The problem of conceptual imprecision is compounded by the fact that capital theory in general is already fairly abstract, and can be straight-up confusing. However, I believe that a sound understanding of capital will not only show that Nelson Nash and his Infinite Banking Concept are Mengerian to the core, but that a good idea of capital may in fact be the key to an Austrian Theory of Finance. An Austrian Finance to mirror Austrian Economics, if you will.

Here’s the rub though. I do not think that the current view of capital among most Austrian Economists is sufficient. It isn’t that it’s totally wrong, but the emphasis is certainly misplaced.

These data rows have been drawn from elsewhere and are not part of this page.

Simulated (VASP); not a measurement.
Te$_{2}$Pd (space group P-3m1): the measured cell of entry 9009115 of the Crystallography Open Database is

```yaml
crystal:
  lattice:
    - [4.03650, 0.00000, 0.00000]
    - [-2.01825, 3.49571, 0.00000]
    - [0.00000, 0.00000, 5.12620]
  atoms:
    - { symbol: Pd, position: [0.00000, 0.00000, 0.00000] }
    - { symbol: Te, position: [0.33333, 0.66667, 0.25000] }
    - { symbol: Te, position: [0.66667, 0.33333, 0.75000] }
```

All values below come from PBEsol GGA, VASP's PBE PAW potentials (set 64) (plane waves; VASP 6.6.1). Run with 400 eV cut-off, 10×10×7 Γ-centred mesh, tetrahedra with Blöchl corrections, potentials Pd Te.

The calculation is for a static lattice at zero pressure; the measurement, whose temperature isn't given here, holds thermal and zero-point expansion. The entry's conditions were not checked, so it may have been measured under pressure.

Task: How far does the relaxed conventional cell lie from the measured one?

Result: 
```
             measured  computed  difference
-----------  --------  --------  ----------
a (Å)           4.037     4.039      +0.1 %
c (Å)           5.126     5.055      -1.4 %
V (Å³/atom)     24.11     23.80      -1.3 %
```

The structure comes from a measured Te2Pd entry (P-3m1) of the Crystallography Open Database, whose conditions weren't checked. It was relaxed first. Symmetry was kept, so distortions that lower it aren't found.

This is what happened. In 1871 Carl Menger launched the Austrian School of Economics with the publication of his book Principles of Economics. Capital was not the subject of that book. In fact, what counts for Austrian Capital Theory today is based on a few lines in what was originally a footnote in the book (it’s a German footnote, i.e. a very long footnote, and so appears in an appendix in the current publication). In those few lines, Carl Menger calls capital the “quantity of economic goods” employed in production over time.

Those few lines grew up and became modern Austrian Capital Theory. Austrian Economists like Roger Garrison will argue that capital in Austrian Capital Theory is the temporal structure of production. Temporal refers to time. Production occurs over time. Some production occurs further away from the act of consumption. Other production occurs closer in time to consumption. You can group these various production activities, sequentially, according to their proximity in time to consumption.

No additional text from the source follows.